Yesterday’s U.S. DMCA Rulemaking decision, which established a series of new anti-circumvention exceptions, attracted considerable attention on both sides of the border.  In the U.S., critics of the DMCA noted the progress in addressing some of the DMCA’s most troubling consequences by creating exceptions for unlocking and jailbreaking cellphones and circumventing DVD locks in several circumstances (though the decision is hardly a panacea given the restrictions on distributing circumvention tools, contractual restrictions, and the absence of a general right to circumvent for lawful purposes).

From a Canadian perspective, the U.S. decision – combined with the recent 5th Circuit Court of Appeals ruling linking circumvention to copyright and the USTR decision to cave on the digital lock rules in ACTA – provides a timely reminder of the mistake that is the digital lock rules in C-32. 

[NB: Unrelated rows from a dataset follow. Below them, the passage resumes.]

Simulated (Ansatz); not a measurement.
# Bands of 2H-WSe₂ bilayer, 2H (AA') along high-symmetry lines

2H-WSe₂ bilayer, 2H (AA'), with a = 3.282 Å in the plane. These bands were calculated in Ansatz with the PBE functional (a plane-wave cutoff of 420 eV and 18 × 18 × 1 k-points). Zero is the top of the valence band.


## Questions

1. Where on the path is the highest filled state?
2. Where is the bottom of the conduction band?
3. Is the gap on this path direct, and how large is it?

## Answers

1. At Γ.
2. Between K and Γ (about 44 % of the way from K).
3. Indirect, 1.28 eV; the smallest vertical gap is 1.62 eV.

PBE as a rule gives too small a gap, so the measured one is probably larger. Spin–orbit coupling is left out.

Looking back, Industry Minister Tony Clement said he wanted forward-looking legislation designed to last ten years, yet the scope of Bill C-32’s anti-circumvention exceptions became outdated in less than ten weeks.  Canadian Heritage Minister James Moore, when not calling critics “radical extremists,” emphasized that Bill C-32 was not identical to the DMCA.  While he had the notice-and-notice system in mind, weeks later his comments became accurate since it turns out the DMCA is far less restrictive than C-32.

Just how badly does the Canadian bill stack up?  On the two key issues in the bill – digital locks and fair dealing – Canada is far more restrictive than the U.S.  Consider:

  • U.S. rules contain a mandatory review of anti-circumvention exceptions every three years.  There is no mandatory review of the exceptions in the Canadian bill.
  • U.S. rules contain an exception for unlocking and jailbreaking a cellphone.  Canadian rules only cover unlocking.
  • U.S. rules contain an exception for education to circumvent DVD protection to gather a short clip.  Canadian rules, despite various new education exceptions, would treat this as an infringement.
  • U.S. rules contain an exception for documentary film makers to circumvent DVD protection to gather a short clip.  Canadian rules, despite various new creator exceptions for parody and satire, would treat this as an infringement.
  • U.S. rules contain an exception for everyone to circumvent DVD protection to gather a short clip to create non-commercial videos.  Canadian rules include an exception for non-commercial videos, but do not exempt circumvention.
  • U.S. rules contain an exception for e-books designed to facilitate access for the sight impaired.  The Canadian rules do not contain a similar exception.
  • U.S. law contains a flexible fair use provision that covers everything from recording television shows to making backup copies.  Moreover, at least one U.S. appellate court has factored these rules when considering the DMCA.  The Canadian rules contain a series of new fair dealing exceptions that are collectively still more restrictive than the U.S. fair use and are still subject to digital locks.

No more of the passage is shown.